Many companies overlook this, even if they're told about it, because it doesn't compromise users or constitute a security vulnerability. So savvy firms take the data as a competitive advantage and use it for market research.
This is really interesting. Was it using sentiment analysis from news-like sources, or tracking prices/releases, or some other information?
I'm thinking of getting into scraping as a (weird) hobby and still doing high-level research in the field. The point I've quoted stands out to me as one of the biggest hurdles to leap.
Firstly, I'm aware of human-based captcha-defeating systems. You describe captchas that "cannot be outsourced to a mechanical turk-based API". I'm wasn't aware such systems existed, that sounds scary. Do you have any examples?

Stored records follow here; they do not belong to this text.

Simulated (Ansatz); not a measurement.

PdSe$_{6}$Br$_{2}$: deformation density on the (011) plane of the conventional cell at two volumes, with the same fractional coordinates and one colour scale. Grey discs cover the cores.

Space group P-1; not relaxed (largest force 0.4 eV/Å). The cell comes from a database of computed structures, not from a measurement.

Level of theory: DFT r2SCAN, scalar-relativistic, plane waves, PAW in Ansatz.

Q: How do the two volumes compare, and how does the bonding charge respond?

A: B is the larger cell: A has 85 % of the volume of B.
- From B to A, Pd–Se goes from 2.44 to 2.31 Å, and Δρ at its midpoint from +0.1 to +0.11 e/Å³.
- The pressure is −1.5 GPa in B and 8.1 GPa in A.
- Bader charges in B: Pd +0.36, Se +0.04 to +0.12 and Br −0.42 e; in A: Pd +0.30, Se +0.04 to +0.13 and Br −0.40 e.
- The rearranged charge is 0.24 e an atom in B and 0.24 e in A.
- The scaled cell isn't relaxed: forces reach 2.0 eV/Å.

Secondly, I'm a little confused by your mention that #1 will simply raise the latency of the request to 10-20 seconds instead of completely blocking it.
Thirdly, in the case where a captcha (eg, ReCAPTCHA) can be defeated by a captcha-filling service... well, such services are extremely cheap, and there's no per-account fee or overhead. It sounds plausible that one could simply sign up for the captcha-filling service multiple times, and submit captchas to defeat in parallel. Could this work?
Google's latest captcha specification (and similarly sophisticated systems) must be completed in a small window of time, change rapidly, have a varying number of "rounds", and are extremely antagonistic to being reloaded in e.g. a frame.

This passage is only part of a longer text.